UK banks are warning that government plans to crack down on welfare fraud could put them at risk of breaching consumer protection rules. A new law, unveiled on Wednesday, would allow the Department for Work and Pensions (DWP) to recover funds from accounts without a court order. The government department argues this will speed up the debt recovery process and help in the wider fight against welfare fraud.
However, UK Finance, the largest trade body representing UK banks, told the BBC that the plans could undermine banks' own efforts to protect vulnerable account holders. Wednesday's announcement by the government is the culmination of years of efforts by DWP officials to get banks more closely involved in the fight against welfare fraud. A similar plan drawn up by the previous Conservative government failed to pass through parliament before the general election last July.
It is understood that the banking industry has been quietly lobbying against the plans for over a year, but this is the first time they have publicly voiced their concerns. This intervention could cause trouble for government ministers who have spent months trying to win the City's support for their plans to boost economic growth. Currently, the DWP can recover welfare debt from current claimants through the welfare system itself, while also being able to deduct funds through the PAYE system from claimants who are employed.

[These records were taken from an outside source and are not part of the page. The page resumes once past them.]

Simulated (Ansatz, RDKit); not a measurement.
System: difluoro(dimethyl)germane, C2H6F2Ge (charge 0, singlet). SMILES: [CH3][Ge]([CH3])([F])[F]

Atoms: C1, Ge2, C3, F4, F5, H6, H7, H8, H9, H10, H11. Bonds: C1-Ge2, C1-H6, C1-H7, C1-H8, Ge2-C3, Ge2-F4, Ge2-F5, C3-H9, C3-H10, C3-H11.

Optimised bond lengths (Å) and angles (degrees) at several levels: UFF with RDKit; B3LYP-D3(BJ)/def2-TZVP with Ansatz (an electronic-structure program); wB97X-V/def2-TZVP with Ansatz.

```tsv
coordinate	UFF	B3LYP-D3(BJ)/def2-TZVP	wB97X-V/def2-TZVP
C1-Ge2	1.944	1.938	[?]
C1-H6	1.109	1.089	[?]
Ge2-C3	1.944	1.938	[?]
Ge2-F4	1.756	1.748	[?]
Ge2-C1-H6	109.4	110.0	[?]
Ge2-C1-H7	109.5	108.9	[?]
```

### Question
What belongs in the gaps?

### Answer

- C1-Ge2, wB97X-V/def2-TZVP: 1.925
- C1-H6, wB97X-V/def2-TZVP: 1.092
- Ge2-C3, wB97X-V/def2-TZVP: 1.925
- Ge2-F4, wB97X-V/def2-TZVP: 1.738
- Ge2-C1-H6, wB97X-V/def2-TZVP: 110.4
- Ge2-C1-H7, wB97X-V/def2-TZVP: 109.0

The department argues that the ability to recover funds directly from claimants' bank accounts will help to recover money from those who are no longer claiming benefits or are self-employed, and will relieve pressure on the court system. Under the new legislation, the DWP would be able to force banks to transfer welfare debts via a "direct deduction order." Banks will be able to charge claimants fees to cover their administrative costs. The department is obliged to first consider three months of a claimant's bank statements and consider whether a deduction would cause them to suffer "hardship" in meeting their basic living expenses.
Daniel Cichocki, head of economic crime and policy strategy at UK Finance, said the plans need further scrutiny to ensure they do not "put vulnerable customers at risk or conflict with existing regulatory and legal obligations." Mr. Cichocki stated that he agrees with the principle of pursuing fraud, but called for the government to introduce controls to "prevent fraud and error from entering the welfare system in the first place." UK Finance pointed out that the Financial Conduct Authority's (FCA) consumer duty could conflict with the government's plans. Introduced in 2023, the duty sets higher standards for consumer protection and gives banks specific obligations to protect customers who are vulnerable due to their financial situation. Banks that breach these rules could face penalties from the FCA or the Financial Ombudsman.
The banking industry has also raised concerns about new measures that would force them to hand over account information of claimants who show indications that they "may have been" overpaid benefits. This could include an account holder's name, date of birth, and account number, but not transaction information. The department can currently only request such financial information in individual cases where there is reasonable suspicion of fraud. It argues that accessing bank information on a mass scale would allow it to discover potential fraud cases that may have been missed, eventually saving taxpayers an estimated £500m a year once the system is fully rolled out.
According to the latest annual figures, overpayments due to fraud reached £7.4bn last year, around 2.8% of total welfare spending. A further £1.6bn (0.6%) was overpaid due to unintentional errors by claimants, and £0.8bn (0.3%) was overpaid due to errors by the DWP. The DWP has said that initially the only accounts that would be flagged would be those showing sustained activity abroad or holding more than £16,000, which is the usual savings limit to be able to claim Universal Credit.
The new system will initially be piloted with a "limited number" of banks and building societies before being gradually rolled out ahead of a full launch in 2029. However, the specific threshold for when someone's details will be handed over remains unclear - the government has said it wants banks to work with them to establish a "fully automated" system. The Secretary of State for Work and Pensions, Liz Kendall, said the new powers would include "new and important safeguards" - including a requirement for an independent body to review the use of the powers annually.